Eighteen out of 22. That’s the record of Scott Phillips, Texas high school football coach. In 22 years of coaching, he took his teams to the playoffs in 18 of those seasons. While that may be impressive, it could have very easily been 21 of 22 seasons, but that’s part of the story.
Phillips was born in Kerrville, and the family lived in Junction. He was raised there and played football there until he graduated in 1970. He played running back and cornerback for the Eagles, but not so well that any colleges came calling.
Still, college was always in the plans.
“My parents wanted me and my brother to get a college education,“ Phillips said. “They wanted us to get a degree in business, but my passion was sports. My brother said he wanted to get a degree in physical education. When my parents didn’t object, I knew I wanted a physical ed degree, with a health minor.”
Phillips began his coaching career east of Beaumont at West Hardin High School as an assistant. After one year, one of his fellow associate coaches got a head coaching job at High Island on the Texas coast, and he brought Phillips along. There were two coaches on staff that year.
The team had a winning record, after only winning two games in the previous three years, so the district allowed them another assistant. After three years as an assistant, where High Island, a Class B team, lost the state championship to Wheeler, Phillips became the head coach.
The first year as head coach, the Cardinals went 9-1 and tied for the district championship. Only one team qualified for the playoffs in those years, and a coin toss determined that the Cardinals would stay home. The next year, High Island again tied for a district title with a 9-1 record. This time, though, the deciding factor wasn’t a coin toss. Instead, the district had a new rule, and a point differential formula was used to determine district champ. The Cardinals lost out again.
The next three years, Phillips’ teams left nothing to chance, reaching the playoffs each year. In 1985, Class 2A Groveton called and Phillips moved his family there. The Groveton Indians had a good team, losing in the state playoffs to Electra on penetrations. They lost to Refugio, 0-0, in 1987, again on penetrations, then fell to Hughes Springs in the 1988 playoffs before winning it all in 1989 against Lorena.
After five years in Groveton, Phillips took on the duties at Waxahachie. It was a move up in classes, from 2A to 4A. He had watched the team in off-season practices.
“I saw the types of players they had and knew it would be a good job,” he said.
Phillips piloted Waxahachie to a pair of quarterfinal appearances before the team broke through and won the state title in 1992.

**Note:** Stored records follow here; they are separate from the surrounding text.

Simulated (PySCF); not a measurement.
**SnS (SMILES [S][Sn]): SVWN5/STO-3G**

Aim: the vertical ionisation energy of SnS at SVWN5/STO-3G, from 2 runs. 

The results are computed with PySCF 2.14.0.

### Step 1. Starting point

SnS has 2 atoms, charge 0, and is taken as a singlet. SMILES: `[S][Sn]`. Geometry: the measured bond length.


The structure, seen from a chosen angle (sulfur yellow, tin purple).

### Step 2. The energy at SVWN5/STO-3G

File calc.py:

After Waxahachie, Phillips was open to new challenges and moved to Plano. Not Plano, the longtime juggneraut. No, he went to Plano East. Seven out of the eight years Phillips was head coach there, they went to the playoffs. The one year they didn’t make it, Plano had an ineligible player. The district decision makers disqualified Plano and moved Plano East into the playoffs. Two days later, an appeal to Austin reversed the decision and moved Plano back in.
Perhaps it was the fun in going to the “other” team that led Phillips to his last school he coached. Odessa Permian is famous for “Friday Night Lights” and numerous state titles. Instead, Phillips took on the duties at Odessa High. The first year, Odessa went 4-1 in non-district, then dropped all five district games. That was the last time Phillips coached a team that fell short of the playoffs. His last two years, Odessa High beat Permian in both seasons.
Phillips’ philosophy in coaching was to help people. “I believed in telling the players I loved them,” said Phillips, “and I believed in discipline. I didn’t allow profanity or facial hair. They all adhered to the discipline.”
His proudest moment was when Waxahachie won the state title, beating A&M Consolidated in the Astrodome. What made the moment so special was that Phillips was able to hand the state championship trophy to his son, one of his players.
Oh, yes. Plano East is famous in Texas high school football lore not only for the success it had under Phillips, but for a very bizarre game in the 1994 playoffs. It was early in the playoffs, and the Panthers were playing at Texas Stadium against John Tyler from Tyler. With just over four minutes to go, JT had built a 41-17 lead. Seemingly everyone knew the game was over. JT put its backups in the game, and no one expected Plano East to make a game of it.
After Tyler’s touchdown that brought them to 41, they kicked off. With the subs in on defense, Plano East was able to score quickly, cutting the lead to 41-24. Of course, everyone expected an on-side kick. John Tyler got the kick, but the return man was hit hard enough to jar the ball loose, and the Panthers recovered. A few plays later, the score was 41-31.
Again, everyone knew an onside kick was coming. The ball didn’t travel 10 yards, but a Tyler player touched the ball, and Plano East recovered. Again, a Panther score, and a third onside kick attempt. This one was perfect, and the Panthers recovered again.
With 24 seconds left, Plano East led, 44-41. The stands were going wild. The Panthers had been able to contain the Lions’ kick returns, and the decision was made to kick it deep. The Lions got the kick at the three, and the return man didn’t stop running until he had crossed the goal line.
Plano East had a time for a play or two, but the game ended with a Panther loss. John Tyler went on to win the state championship that year.
What do you say to a team who had no hope, but didn’t give up? To a team that seemingly had accomplished one of the greatest comebacks, only to see it slip away in the closing seconds?
“Everybody is just crying,” Phillips recalled. “All you can say is you did all you could. I couldn’t ask for anything more from them.”
When asked about if he had any regrets in his career, his answer was short and to the point: “None at all.”
The Texas High School Football Hall of Fame has no regrets, either, in naming Phillips to its hallowed ranks.